Current law already allows either chamber of the Legislature to cancel an entire emergency declaration by using a petition signed by a majority of its members.

The bill approved Monday at the Capitol in Baton Rouge would allow partial cancellation — a move backers said is needed because a complete cancellation could endanger federal funds.

“It allows us to go in with a scalpel,” Frieman said.

The bill was approved on a 65-31 vote over the objections of opponents who said the concept of allowing a single legislative body to cancel an emergency without the assent of the other is unconstitutional.

They also questioned language in Frieman's bill that changes a requirement that the legislative bodies consult with the state Health Department secretary before moving to end a public health emergency. The bill requires consultation with a “public health specialist" with a degree from an accredited public health school. Frieman argued that the law shouldn't require consultation with an appointee of the governor who makes the declaration.

Rep. Dustin Miller, an Opelousas Democrat, said Frieman should consider requiring consultation with a panel of experts as the bill moves through the legislative process. The bill goes next to the Senate.

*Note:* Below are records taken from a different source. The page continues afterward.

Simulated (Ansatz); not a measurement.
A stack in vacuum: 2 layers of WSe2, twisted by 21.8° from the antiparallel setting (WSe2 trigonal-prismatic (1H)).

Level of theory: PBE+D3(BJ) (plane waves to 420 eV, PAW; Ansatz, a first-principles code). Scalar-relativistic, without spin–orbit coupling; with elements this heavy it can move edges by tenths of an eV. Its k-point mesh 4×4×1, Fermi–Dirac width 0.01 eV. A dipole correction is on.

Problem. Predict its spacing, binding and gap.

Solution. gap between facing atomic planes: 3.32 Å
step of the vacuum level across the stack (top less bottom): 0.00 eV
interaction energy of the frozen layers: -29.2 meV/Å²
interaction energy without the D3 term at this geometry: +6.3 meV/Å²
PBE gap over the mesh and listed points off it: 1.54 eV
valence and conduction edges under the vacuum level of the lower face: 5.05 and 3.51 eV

House members voted in 2020 to end an Edwards public health emergency declaration. A state judge ruled that the law enabling one legislative body to cancel the declaration was unconstitutional, but the case never ended with a definitive appellate or Supreme Court ruling. An appellate court ruled the issue moot after the emergency order in question had expired.

If Frieman's bill becomes law, it would take effect on Jan. 8, 2024, when a new governor takes office, succeeding the term-limited Edwards.